Print      
This day in history

Today is Sunday, May 15, the 136th day of 2016. There are 230 days left in the year.

Today’s birthdays: Playwright Sir Peter Shaffer is 90. Actress-singer Anna Maria Alberghetti is 80. Counterculture icon Wavy Gravy is 80. Former US secretary of state Madeleine Albright is 79. Singer Trini Lopez is 79. Actor Chazz Palminteri is 64. Baseball Hall-of-Famer George Brett is 63. Musician-composer Mike Oldfield is 63. Actor Lee Horsley is 61. TV personality Giselle Fernandez is 55. Actress Brenda Bakke is 53. Football Hall-of-Famer Emmitt Smith is 47. Singer-rapper Prince Be (PM Dawn) is 46. Actress Jamie-Lynn Sigler is 35. Actress Alexandra Breckenridge is 34. Tennis player Andy Murray is 29.

In 1776, Virginia authorized its delegation to the Continental Congress to support independence from Britain.

In 1862, President Abraham Lincoln signed an act establishing the Department of Agriculture.

In 1886, poet Emily Dickinson died in Amherst, Mass., at age 55.

In 1911, the Supreme Court ruled that Standard Oil Co. was a monopoly in violation of the Sherman Antitrust Act, and ordered its breakup.

In 1930, registered nurse Ellen Church, the first airline stewardess, went on duty aboard an Oakland-to-Chicago flight operated by Boeing Air Transport (a forerunner of United Airlines).

In 1940, the original McDonald’s restaurant was opened in San Bernardino, Calif., by Richard and Maurice McDonald.

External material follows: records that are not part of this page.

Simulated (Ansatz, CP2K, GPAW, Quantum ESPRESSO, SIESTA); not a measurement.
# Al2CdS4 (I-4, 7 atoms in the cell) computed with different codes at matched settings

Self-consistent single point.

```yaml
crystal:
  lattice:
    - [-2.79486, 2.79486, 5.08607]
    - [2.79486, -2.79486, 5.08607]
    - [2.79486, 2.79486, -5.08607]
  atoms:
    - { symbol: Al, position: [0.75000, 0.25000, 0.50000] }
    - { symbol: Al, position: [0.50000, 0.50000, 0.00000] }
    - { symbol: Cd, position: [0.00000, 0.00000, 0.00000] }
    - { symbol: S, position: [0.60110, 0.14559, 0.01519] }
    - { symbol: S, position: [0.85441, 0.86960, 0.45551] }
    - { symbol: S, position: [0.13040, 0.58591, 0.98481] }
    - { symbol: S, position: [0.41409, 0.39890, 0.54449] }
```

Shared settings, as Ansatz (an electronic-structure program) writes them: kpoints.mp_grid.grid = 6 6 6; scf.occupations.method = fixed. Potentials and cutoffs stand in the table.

In 1963, astronaut L. Gordon Cooper blasted off aboard Faith 7 on the final mission of the Project Mercury space program.

In 1970, just after midnight, Phillip Lafayette Gibbs and James Earl Green, two black students at Jackson State College in Mississippi, were killed as police opened fire during student protests.

In 1972, Alabama Governor George C. Wallace was shot and left paralyzed by Arthur H. Bremer while campaigning for president in Laurel, Md. (Bremer served 35 years for attempted murder.)

In 1988, the Soviet Union began the process of withdrawing its troops from Afghanistan, more than eight years after Soviet forces entered the country.

In 1991, Edith Cresson was appointed by French President Francois Mitterrand to be France’s first female prime minister.

In 2006, in an Oval Office address, President George W. Bush said he would order as many as 6,000 National Guard troops to secure the US border with Mexico, and urged Congress to give millions of immigrants in the United States illegally a chance at citizenship. A defiant Saddam Hussein refused to enter a plea at his trial, insisting he was still Iraq’s president as a judge formally charged him with crimes against humanity.

In 2011, mobilized by calls on Facebook, thousands of Arab protesters marched on Israel’s borders with Syria, Lebanon, and Gaza in an unprecedented wave of demonstrations, sparking clashes that left at least 15 dead.

In 2015, a jury sentenced Dzhokhar Tsarnaev to death for the 2013 Boston Marathon bombing that killed three and left more than 250 wounded.